Dark Age Iron Savior wrote:Many early CRPGs had grid-based combat systems that bear a passing resemblance to later SRPGS - the SSI Gold Box games, Ultima III-VI (although VI and the two Worlds of games removed the abstract overworld and made everything take place in the same kid of map, including combat, which was pretty unique for the time). Not many of them really stand up today though.
http://forum.insomnia.ac/viewtopic.php?t=2761
I think Mr. Iron Savior has been reading Tim Rogers too seriously. I mention this because it's the only other instance where I've read such a claim. Here are some choice quotes from Rogers' Super Mario Bros. 3 review.
So it was in that great centrifuge Super Mario Bros. 3 was born. The “adventure” was pried away from the “action”, and the “world map” came into being. No platform-action-adventure game that mattered would ever be without one again. (Seriously, Bubsy doesn’t matter, and Sonic doesn’t count, because he was something else.)
Years of hindsight have opened my ears to the truth: though I had at first, at age ten, been admittedly disappointed that the music playing in World 1-1 was not the original Super Mario Bros. theme, I have grown, and changed; now that I’ve been laid more than a few times, I can see that the music in Super Mario Bros. 3 is, in fact, the champion; the main stage themes are deeper and bolder, and the fourteen-second pop-symphonies (my absolute favorite) that cycle over those superfluous world maps only grow more musically amazing with time.
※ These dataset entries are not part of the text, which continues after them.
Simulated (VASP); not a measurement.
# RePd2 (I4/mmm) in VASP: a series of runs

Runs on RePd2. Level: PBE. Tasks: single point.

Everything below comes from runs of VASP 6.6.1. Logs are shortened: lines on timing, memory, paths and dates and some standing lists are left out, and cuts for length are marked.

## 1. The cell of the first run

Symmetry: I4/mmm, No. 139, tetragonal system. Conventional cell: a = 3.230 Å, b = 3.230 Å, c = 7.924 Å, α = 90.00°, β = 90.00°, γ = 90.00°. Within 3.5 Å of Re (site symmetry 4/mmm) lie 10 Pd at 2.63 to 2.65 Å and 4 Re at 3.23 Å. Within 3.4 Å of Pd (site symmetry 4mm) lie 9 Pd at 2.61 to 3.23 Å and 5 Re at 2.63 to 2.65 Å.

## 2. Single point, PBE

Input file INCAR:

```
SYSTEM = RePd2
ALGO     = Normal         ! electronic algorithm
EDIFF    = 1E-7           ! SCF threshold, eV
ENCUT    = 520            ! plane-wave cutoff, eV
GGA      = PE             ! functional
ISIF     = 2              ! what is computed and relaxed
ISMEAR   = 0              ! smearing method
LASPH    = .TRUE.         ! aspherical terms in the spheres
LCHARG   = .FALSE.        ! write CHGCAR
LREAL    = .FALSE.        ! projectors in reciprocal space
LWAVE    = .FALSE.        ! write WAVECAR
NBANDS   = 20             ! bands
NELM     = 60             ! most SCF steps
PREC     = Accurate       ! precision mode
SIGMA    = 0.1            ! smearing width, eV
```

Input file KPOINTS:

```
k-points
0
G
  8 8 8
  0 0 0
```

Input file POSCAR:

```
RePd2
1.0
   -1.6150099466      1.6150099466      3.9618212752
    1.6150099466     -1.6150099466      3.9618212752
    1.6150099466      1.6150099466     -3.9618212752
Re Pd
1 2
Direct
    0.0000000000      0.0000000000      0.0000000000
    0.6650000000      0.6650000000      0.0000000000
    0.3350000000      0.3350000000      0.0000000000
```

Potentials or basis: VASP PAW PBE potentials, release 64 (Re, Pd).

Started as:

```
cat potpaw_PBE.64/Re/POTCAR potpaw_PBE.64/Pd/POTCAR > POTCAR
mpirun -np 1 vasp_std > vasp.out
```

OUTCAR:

Super Mario Bros. 3’s greater game design is about throwing caution to everything; other developers failed to sell more copies than Super Mario Bros. 3 because they tried to make it “better” or “cleaner”. Take the world map, for example: in the future, in Super Mario World 2: Yoshi’s Island, Nintendo themselves would try to “clean up” the world map by making it a straight line. Literally: all of the levels are oriented on a straight line, with a pastel, sketch-like background. Each stage starts roughly where the last one left off — there’s some kind of sketchy internal continuity. Yoshi’s Island was recognizing that the world map scenes in Super Mario Bros. 3 were kind of superfluous, though it was simultaneously dead scared to excise them completely. This is the kind of Nintendo we 21st Century Man-Boys grew up alongside with: when it came time to make a baseball game starring Mario characters, Nintendo would include a Goomba as a playable character, because Goomba was their property, and when it came time for Goomba to step up to the plate, well, the bat was just going to have to hover outside Goomba’s head, because it doesn’t matter if Goomba didn’t have hands — he was Nintendo’s property, and they were going to use him.
Mario 3 had a superfluous world map, and an ever-present, eyesore-sized heads up display...
Obviously “multiple stage exits” is a brilliant idea, though wouldn’t that make the “world map”, as executed in Super Mario Bros. 3, kind of even more superfluous?